Reputation: 57
I am new to Data Science with Python, Numpy, and Pandas. So, excuse me if my question is very trivial.
Is there a way to print the value_counts of any two or more columns from a Python dictionary?
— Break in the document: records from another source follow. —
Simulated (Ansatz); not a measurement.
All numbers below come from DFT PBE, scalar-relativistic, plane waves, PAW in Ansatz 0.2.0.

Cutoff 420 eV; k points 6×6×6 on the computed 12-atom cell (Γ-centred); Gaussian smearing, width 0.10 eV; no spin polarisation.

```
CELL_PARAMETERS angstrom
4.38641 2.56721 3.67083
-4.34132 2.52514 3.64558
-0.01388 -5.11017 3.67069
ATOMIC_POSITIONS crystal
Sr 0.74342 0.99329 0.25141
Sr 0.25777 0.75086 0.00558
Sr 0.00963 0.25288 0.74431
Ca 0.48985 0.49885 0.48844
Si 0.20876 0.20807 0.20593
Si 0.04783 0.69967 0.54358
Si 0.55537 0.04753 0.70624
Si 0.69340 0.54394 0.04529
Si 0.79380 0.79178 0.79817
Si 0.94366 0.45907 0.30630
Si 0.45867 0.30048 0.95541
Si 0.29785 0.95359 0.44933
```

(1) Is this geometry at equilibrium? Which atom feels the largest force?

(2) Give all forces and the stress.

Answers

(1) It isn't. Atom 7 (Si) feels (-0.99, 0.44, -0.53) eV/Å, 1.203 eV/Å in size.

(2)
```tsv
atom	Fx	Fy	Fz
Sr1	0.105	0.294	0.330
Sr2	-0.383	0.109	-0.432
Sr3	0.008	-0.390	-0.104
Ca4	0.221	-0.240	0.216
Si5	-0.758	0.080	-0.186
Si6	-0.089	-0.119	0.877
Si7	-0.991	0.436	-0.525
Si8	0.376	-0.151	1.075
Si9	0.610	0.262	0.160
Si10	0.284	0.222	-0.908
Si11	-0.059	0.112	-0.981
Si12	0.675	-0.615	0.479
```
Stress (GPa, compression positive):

For example, right now I am just printing the value_counts of the columns I want like below:
import os
import numpy as np
import pandas as pd
import matplotlib as plot
dict_h = {'a':['APPLE', 'DONUT', 'APPLE', 'APPLE', 'APPLE', 'DONUT', 'PEAR'],
'b':['PEAR', 'DONUT', 'DONUT', 'DONUT', 'APPLE', 'PEAR', 'DONUT'],
'c':['APPLE', 'APPLE', 'APPLE','DONUT','DONUT','DONUT','PEAR'],
'd':['PEAR', 'PEAR', 'PEAR','DONUT','DONUT','DONUT','PEAR']}
print('\n')
print('Orignal Dict:')
print(dict_h)
y = pd.DataFrame.from_dict(dict_h, orient='index')
print('\n')
print(y.describe())
print('\n')
print(y[0].value_counts())
print('\n')
print(y[1].value_counts())
That prints:
...
PEAR 2
APPLE 2
Name: 0, dtype: int64
DONUT 2
PEAR 1
APPLE 1
Name: 1, dtype: int64
but instead, I was hoping to use print like this:
0 1
-------------
APPLE 2 1
PEAR 2 1
DONUT NaN 2
-------------
Thank you. Drew
Upvotes: 2
Views: 181
Reputation: 22503
To get your desired output, use transpose
and melt
with crosstab
:
s = df.T.melt()
print (pd.crosstab(s["value"], s["variable"]))
variable 0 1 2 3 4 5 6
value
APPLE 2 1 2 1 2 0 0
DONUT 0 2 1 3 2 3 1
PEAR 2 1 1 0 0 1 3
Upvotes: 2